By Rebecca Schmid
The Deutsches Symphonie-Orchester Berlin is off to a fine start this season, having gained Tugan Sokhiev as music director after an interim period senza maestro following Ingo Metzmacher’s departure in 2010. On Wednesday, Paavo Järvi and the violinist Janine Jansen joined the orchestra together for the first time in a performance of Bruch’s Violin Concerto at the Philharmonie. The only work by this German composer to have entered the canon is also his first violin concerto, an original assimilation of the devotion to Mendelssohn and Schumann which he would never relinquish despite the growing influence of the New German School in his time.

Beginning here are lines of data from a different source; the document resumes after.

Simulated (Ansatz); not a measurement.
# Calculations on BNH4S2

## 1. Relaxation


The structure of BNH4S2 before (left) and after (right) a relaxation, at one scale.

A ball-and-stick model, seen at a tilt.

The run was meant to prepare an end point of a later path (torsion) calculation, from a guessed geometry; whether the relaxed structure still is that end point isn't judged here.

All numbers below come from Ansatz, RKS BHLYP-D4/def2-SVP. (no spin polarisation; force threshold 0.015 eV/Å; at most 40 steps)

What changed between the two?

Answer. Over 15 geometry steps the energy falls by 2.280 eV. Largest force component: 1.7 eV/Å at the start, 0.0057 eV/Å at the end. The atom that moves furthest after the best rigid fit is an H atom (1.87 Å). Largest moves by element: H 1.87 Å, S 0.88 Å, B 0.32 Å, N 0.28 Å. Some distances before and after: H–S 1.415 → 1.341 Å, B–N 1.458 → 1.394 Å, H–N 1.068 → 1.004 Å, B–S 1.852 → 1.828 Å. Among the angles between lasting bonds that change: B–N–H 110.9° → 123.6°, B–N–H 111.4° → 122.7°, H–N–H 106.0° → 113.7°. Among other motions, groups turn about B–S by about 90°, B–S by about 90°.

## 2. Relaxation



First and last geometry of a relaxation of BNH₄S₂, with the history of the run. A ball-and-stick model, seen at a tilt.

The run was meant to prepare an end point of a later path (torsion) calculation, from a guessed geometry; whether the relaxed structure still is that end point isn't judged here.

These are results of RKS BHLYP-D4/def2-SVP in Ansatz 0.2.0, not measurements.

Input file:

Jansen, a regular fixture in the Philharmonie-based chamber series Spectrum Concerts before entering the international spotlight, imbued improvisatory moments of lyricism in the opening movement with unselfconscious passion. While the climbing runs of the inner Adagio verged on the muscular, her seamless, chamber-like communication with the orchestra and its full-bodied strings, in much better form than last season, made for a satiating performance. The account grew in intensity for the last movement as Jansen’s visceral playing found an ideal outlet in Bruch’s fierce harmonics. Her liveliness carried directly over to the orchestra in fortissimo passages which Järvi harnessed without force. As an encore, Jansen offered a soulful account of a Bach Partita, finding the right balance between introspection and sentimentality.
The opening performance of Nielsen’s First Symphony, which leans heavily on Beethoven for structural and motivic inspiration, proved less gripping. While the tension brewing in the simple harmonies of the inner Andante emerged nicely through the DSO’s chiselled strings, the climatic harmonic changes of the third movement could have been plumbed to greater effect. The orchestra also did not shine in hard-edged attacks and at times wobbly woodwinds of the first Allegro movement. Järvi’s good humored presence kept the energy high through moments of Nordic grandeur, and the orchestra found its stride in the winding melodies of the final movement.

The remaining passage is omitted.